History
Originally a country lane running north-south along what is now the eastern boundary of Hyde Park, it became a fashionable residential address from the eighteenth century onwards, offering both views across Hyde Park and a position at the most fashionable western edge of London. It became lined with some of the largest privately owned mansions in London, including the Duke of Westminster's Grosvenor House and the Holford family's Dorchester House (demolished in 1929 and replaced by 1931 with The Dorchester), which are now both hotels, and the Marquess of Londonderry's Londonderry House, which has been demolished.
On a corner with Oxford Street, Somerset House (No. 40), built in 1769-70, was successively the town house of Warren Hastings, a former Governor-General of India, the third Earl of Rosebery, and the Dukes of Somerset.

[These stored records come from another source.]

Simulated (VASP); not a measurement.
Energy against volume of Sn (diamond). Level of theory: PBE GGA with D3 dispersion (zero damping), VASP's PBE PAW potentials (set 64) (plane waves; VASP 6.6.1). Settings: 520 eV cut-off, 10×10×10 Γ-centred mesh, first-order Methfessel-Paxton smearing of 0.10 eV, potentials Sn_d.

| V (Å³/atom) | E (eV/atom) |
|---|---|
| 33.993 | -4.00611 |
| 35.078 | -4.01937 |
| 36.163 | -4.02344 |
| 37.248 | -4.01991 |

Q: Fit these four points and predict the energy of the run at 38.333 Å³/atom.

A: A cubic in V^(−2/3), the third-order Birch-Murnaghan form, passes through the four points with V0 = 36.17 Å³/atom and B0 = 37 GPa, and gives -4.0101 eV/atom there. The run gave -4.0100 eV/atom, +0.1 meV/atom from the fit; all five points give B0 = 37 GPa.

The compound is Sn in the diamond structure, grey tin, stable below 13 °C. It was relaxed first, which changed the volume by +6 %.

In the 1960s the Lane was widened to three lanes each way either side of a central reservation. This required the demolition of a number of houses at Hyde Park Corner which had previously formed a line east of Apsley House in Piccadilly. It also meant claiming land previously in Hyde Park to make room for the multi-lane carriageway. The result was substantially to diminish the appeal of Park Lane as a residential address, since it became one of the busiest and noisiest roads in central London, retaining little or none of the pastoral atmosphere that once made it popular. The widening of the road distanced the houses on the east side of Park Lane from Hyde Park itself, access to which is now by underpass.